Xmas Time is here (already?)



"Look, Charlie, let's face it. We all know that Christmas is a big commercial racket. It's run by a big eastern syndicate, you know."

Kelly Groehler, a BestBuy spokeswoman, noted that CEO Brian Dunn, once a store employee himself, "fully appreciates" the feelings of Melaragni and others, adding that Dunn will miss much of the holiday himself as he helps stores in Minnesota gear up for Black Friday. In a statement on the matter, the company said, "This year, customers have told us -- and our competitors -- that they plan to shop on Thanksgiving Day, and earlier than ever on Black Friday. We therefore made the difficult decision to move our opening Black Friday to midnight. We know this decision changes Thanksgiving plans for some of our employees, and we empathize with those who are affected."
Frankly, I'm surprised we aren't hearing arguments about how opening at midnight on "Black Friday" will create jobs, or how eliminating holidays and weekends will "create jobs."

Seriously.

Apparently the stores could open at noon on Thanksgiving and people would still be lined up from closing time on Wednesday night. This phenomenon seems only to apply to malls and "big box" stores, though. I worked retail for years, and "Black Friday" at the small store I clerked for was always a quiet day. It seems everyone took family to the mall on Friday, to get them out of the house (thus do we entertain ourselves in America). Our regular customers came by on Saturday, or in December. But I've seen the earnest faces of people jamming stores to get "bargains" the moment the stores resumes sales after the Thanksgiving turkey is devoured, people who don't seem to have an extended family they want to get out of the house. I really don't understand it.

Why this isn't all seen as a War on Christmas, or even a War on Thanksgiving*, is beyond me. Best I can figure, we need to put the "Christ" back in Xmas because it's better marketing for everybody. The slogan alone is still good for billboards and bumper stickers, and those things don't grow on trees.

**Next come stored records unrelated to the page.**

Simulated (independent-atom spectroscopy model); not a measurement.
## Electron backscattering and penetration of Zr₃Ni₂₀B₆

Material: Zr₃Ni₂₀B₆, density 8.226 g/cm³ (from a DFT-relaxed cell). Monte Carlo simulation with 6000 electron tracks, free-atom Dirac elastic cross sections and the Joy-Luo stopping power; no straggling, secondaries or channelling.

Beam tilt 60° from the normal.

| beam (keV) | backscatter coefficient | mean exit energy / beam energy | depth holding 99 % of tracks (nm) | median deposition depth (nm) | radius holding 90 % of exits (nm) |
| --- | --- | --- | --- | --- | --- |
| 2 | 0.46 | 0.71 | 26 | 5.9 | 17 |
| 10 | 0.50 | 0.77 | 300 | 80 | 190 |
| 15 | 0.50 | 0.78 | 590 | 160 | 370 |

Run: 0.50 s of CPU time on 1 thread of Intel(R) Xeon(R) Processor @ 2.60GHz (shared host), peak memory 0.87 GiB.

And yes, this year Christmas seemed to obliterate Thanksgiving entirely (the decorations are already up, the carols are already caroming from the speakers in the stores; that's been true for a week now. I even passed a house yesterday already festooned with Christmas lights and yard figurines and fake Xmas trees), and Hallowe'en became the new unofficial gateway to Xmas excess. Thanksgiving vanished in the rush to sleigh bells and fake snow and ceramic "villages." Do we really love Xmas this much? Or are the stores just desperate to balance their books before New Year's?

Since Christmas Day falls on a Sunday this year, I'm every curious to see what the most heavily marketed churches will do about Sunday being a "family holiday." If the past is any guide....


*which apparently has been going on for years. I had no idea.